Those in-game centuries will be spent building up your besieged island kingdom, which floats in a sea of tangerine Cadence yuck. It’s a stop-start process of fast-forwarding through mortal lifetimes, the advance of years auto-paused when key decisions arise. Some are almost always gripping, such as text events with no obvious answers, or what to research next. Others are variable, such as who to manage your Keeps, where you establish bloodlines and twisted genealogies. While the latter will define your game at first, finding replacements for custodians with mayfly-like lifespans does grow wearying once you’ve established enough houses that heroes aren’t in short supply.

The bigger portion of a playthrough, however, is dedicated to guiding five heroes in turn-based battle. The two-phase moves and ability-heavy combat are familiar, but slightly less substantial than their clear ancestor, only irregularly generating the same gripping sense of peril and of gaming the odds. Still, in the Cadence, Double Fine finds cheeky new ways to vary the rules. Twitchers can teleport, but do so by swapping places with a hero, scattering formations; Wrinklers age their targets five years with every hit. It doesn’t matter how thick your armour is if your heart just stops.

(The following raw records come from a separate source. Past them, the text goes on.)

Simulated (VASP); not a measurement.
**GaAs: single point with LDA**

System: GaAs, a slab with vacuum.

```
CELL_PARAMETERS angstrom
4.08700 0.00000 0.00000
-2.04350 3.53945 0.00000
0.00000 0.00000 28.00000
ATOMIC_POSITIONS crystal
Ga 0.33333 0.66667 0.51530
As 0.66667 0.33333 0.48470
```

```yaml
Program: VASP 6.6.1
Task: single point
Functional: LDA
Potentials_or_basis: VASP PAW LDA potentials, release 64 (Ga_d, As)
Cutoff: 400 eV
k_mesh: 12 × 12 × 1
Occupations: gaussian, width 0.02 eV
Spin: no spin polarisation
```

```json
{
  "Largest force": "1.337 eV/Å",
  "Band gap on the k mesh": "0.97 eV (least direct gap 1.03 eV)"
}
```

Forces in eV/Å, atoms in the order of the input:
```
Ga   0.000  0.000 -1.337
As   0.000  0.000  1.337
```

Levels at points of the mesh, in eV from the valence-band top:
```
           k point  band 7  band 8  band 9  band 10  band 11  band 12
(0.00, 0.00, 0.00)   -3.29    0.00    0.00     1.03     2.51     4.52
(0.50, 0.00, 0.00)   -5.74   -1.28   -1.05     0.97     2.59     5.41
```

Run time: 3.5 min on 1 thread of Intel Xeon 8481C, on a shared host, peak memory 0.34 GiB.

Not that you’ll get too attached to individuals – natural ageing means even your best heroes can’t dodge the Reaper for long – but where Massive Chalice breaks away from its inspiration is in the things that do last. Raise a high-level hero and they might leave behind a Relic, a weapon bequeathed to their house. These level independently and, when combined with the trickle down of XP through generations, create the sense of your grand houses growing in might, even if zooming out that far does detach you from their members.

Beautiful and varied, Massive Chalice has the bearing of a great house itself. Its escalation to a meaty endgame is novel, but pestering relatives and a paucity of hardships in combat hold it back from greatness.